Post # 1
This weekend, out of the blue, my little brother texted me and asked if it was okay if he used his plus one for my wedding in 2.5 months. I didn’t even know he was dating anyone. I said sure, because I don’t find it a big deal. I was more in shock that he had a girlfriend who he wanted to take home to meet my family. This will be the first time that he has ever taken a girl home.
Last weekend was also the first time my parents have heard of this girl existing, and they sounded less than… enthused about this developement. I think they would pefer to meet her at some point in time when they didn’t have a million things going on. There are other concerns that they likley have with my brother still being in school and financially dependent on them that might make them a little hesitant about him dating period.
She won’t be in any formal pictures, and we aren’t really having any pictures at our reception other than of speaches, first dances and cake cutting. There won’t be a lot of opertunities for her to be in a lot of pictures, so I’m not worried about that. Really, I just feel like she might not have a good time as she won’t know anyone and my brother is a groomsman.
I can see my parents side, but I’m not overly worried other than her having a bad time. Please note, I’m not taking back my yes to inviting her, but I’m curious as to what other Bees would do.
Post # 2
I can relate on a different level. My parents are divorced and his long time girlfriend wanted to come to the wedding so my dad asked if he could bring her. Long story short, I don’t really like her but didn’t want to hurt my dad. My mom doesn’t get along with her so she just kept her distance. She wasn’t in any pictures really and didn’t ask to be. It wasn’t terribly awkward, or as bad as I thought. I would just go with it, and be nice to her. She didn’t impact my wedding so looking back I wouldn’t change it.
Post # 3
I started dating my SO while we were still in school and financially dependent. I don’t think that means much, a lot of people meet in college. It would, however, be nice to meet her before the wedding
Post # 4
Misswhowedding: On a family level, I guess it’s a little weird that he is taking her to a wedding when she doesn’t know your family and they are such a new couple. But maybe the wedding buzz is making him want to commit.
All that aside, a plus one is that person’s plus one. Unless you put a name on the invite, whomever that person wants to bring should be of no consequence. Lots of people bring plus ones that don’t know anyone else, it’s quite common, and it’s not your job to worry about whether or not they will be bored. You’ll have plenty else going on 🙂
Post # 5
Misswhowedding: Why would they mind him dating someone? He’s still in school – as in university? I don’t think you can (or should) stop university aged students from dating.

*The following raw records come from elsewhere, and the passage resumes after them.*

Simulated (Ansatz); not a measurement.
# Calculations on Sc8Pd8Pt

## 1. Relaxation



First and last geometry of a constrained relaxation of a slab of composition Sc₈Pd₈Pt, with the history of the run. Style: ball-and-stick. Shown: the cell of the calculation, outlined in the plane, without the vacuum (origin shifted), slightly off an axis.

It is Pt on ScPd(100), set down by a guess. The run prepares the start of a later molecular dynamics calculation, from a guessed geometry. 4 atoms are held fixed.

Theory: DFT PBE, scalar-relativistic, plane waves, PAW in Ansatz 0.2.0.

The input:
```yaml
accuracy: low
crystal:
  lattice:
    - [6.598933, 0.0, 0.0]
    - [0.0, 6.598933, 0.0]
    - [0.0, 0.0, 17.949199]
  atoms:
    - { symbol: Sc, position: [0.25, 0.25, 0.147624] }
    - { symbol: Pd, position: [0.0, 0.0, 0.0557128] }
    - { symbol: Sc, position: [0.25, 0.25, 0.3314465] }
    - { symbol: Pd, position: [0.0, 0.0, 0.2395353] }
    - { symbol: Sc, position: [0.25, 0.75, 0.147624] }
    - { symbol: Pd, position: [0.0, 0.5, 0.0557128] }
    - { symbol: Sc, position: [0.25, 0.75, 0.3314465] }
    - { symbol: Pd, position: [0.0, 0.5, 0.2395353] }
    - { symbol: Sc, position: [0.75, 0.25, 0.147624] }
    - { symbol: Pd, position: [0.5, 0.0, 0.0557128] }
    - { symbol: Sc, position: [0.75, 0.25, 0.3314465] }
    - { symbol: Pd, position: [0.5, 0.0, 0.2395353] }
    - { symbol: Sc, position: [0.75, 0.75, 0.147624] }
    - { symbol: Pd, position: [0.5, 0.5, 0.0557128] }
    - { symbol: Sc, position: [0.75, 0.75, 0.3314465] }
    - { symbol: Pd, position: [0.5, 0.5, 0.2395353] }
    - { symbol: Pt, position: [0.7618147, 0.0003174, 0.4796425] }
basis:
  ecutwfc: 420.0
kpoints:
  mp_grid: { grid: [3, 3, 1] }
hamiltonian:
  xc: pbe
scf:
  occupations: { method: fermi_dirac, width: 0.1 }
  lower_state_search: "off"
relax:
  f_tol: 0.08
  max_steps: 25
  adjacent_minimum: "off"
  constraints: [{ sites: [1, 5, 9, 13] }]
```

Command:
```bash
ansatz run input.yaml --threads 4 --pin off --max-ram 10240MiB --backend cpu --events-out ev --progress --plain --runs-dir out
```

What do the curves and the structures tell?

Plus 1s often only know their date at the wedding, and they usually manage to have a good time. I really wouldn’t worry about that. If they haven’t been dating that long, she might be excited about their first fancy evening out.
Post # 6
Your parents wouldn’t allow your brother to date because he’s in school? What’s that about?
Post # 7
I guess I’m not sure what you were expecting when you gave him a +1. When I found out I would be meeting my brother’s girlfriend at my wedding I was very excited. She knew what she was getting into (meeting everyone at once and only knowing my brother who was a GM) when she accepted so I didn’t worry about too much about her.
I’m confused about why being financially independent plays a part in being in a relationship.
Post # 8
HeHowe must like this girl to bring him to your family wedding, you never know she might be the one for him in a few years! And if she’s in a few pics what’s the big deal? Even if they don’t date in a few weeks it will be something to remember for years to come.
Post # 9
MOHlookingForIdeas: oneofthesethings: MrsBeck: My parents are warry about dating while you are still in college. There are a few reasons behind it. In my brother’s case, he has had trouble in the past juggling responsiblities. He should be done this semester, but screwed up with time managment and had to retake a class and now won’t be done until 2015 due to pushing back other things. They are mostly afraid that he will do something similar again.
Again, I’m not concerned about this, I’m mostly letting my parents concern make me question myself. Really what I expected out of him having a plus one is that he wouldn’t bring anyone. Him dating someone is VERY new (a this weekend development) I’m not worried about her being there. I’m mostly giving in a bit to how my parents sounded discussing this, which was not at all happy.
Post # 10
You gave him a plus one, he’s using his plus one. Just cuz he’s in school doesn’t mean he can’t date…..jesus that’s ridiculous. If I were him and I read this, I would seriously rethink introducing anyone to my family if this was what they thought of me.
Post # 11
Are there any informal (or formal) pre-wedding events that she might be able to attend with your brother? That would give her a chance to meet people beforehand.
I would be very excited to meet her at the wedding. I find your comment about dating whilst studying to be very odd, that is when the majority of couples meet. Now if they were already talking marriage, I could see how that might be a issue but they aren’t, they are just dating.
Post # 12
Misswhowedding: My brother got a new gf about a month before my wedding, after the invitations had gone out (to him and his ex). I think I met her once, briefly, before the wedding. It was absolutely no problem her being there (and not the ex of course).
There’s no need for you to be worried whether she’ll have a good time. She and your brother know her better than you, and they have decided she’ll be alright.
Post # 13
I went to FIs cousins wedding after we had only been dating for about 1 month. We were both still in high school at the time. I had a nice time meeting some of his family. It was a little overwhelming at times but im glad that i went.
Post # 14
Misswhowedding: I honestly would have thought the majority of marriages/relationships start in college (mine did), so your parents objections are likely not to be understood by many. Your wedding is still a few months off, so maybe your family will have a chance to meet her before then. I would be happy for my brother to have someone special enough in his life to be a +1 at a family wedding.